Yes. That is what the spec says. However, if the search query is expensive you need some form of caching. Either on the endpoint itself caching the data, or the mechanism with location to redirect to the location of the result.
Putting something in a spec does not automatically make it true. In the real world if you repeat expensive queries more than an undefined amount you get blocked or at least bot-checked.
From the browser POV it doesn't need to ask if you want to re-send data.
Putting something in a spec does not automatically make it true.

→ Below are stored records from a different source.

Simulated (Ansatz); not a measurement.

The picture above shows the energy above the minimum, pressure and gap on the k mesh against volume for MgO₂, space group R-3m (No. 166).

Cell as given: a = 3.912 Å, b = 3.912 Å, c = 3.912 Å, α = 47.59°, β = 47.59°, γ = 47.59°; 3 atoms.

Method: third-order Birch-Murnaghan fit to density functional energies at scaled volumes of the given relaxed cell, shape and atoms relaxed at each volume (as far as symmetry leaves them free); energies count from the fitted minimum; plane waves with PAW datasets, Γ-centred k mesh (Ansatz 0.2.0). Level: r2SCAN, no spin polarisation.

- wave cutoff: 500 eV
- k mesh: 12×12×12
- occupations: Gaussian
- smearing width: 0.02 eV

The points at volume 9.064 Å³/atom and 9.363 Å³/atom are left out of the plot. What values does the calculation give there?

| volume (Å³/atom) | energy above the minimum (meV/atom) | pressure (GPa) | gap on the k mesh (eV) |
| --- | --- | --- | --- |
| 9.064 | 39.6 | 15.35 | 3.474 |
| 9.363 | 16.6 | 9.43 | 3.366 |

Terrible news for computing.

The point is that you need to take care to make the implementation of that endpoint safe. It isn’t safe magically by itself.
Great, got it. I'll update my running "how computing works" chart with this new information:

  | implementation = reality | magic  |
  |-----------------------------------|
  | 999,999,999,971 (+1)     | 0      |
Why the snark? The existing methods have been around for ages. Many engineers I’ve encountered were not even aware that there was a distinction between “idempotent” and “safe” as attributes of a method and generally conflated them, using “safe” in the sense of the dictionary definition instead of the spec’s.

Elsewhere it was suggested that we can now replace POST with this query. I was trying to be cautionary because just changing the method alone will bring different behaviour. I did so in brevity because I was in a rush. IMHO, that does not call for snark.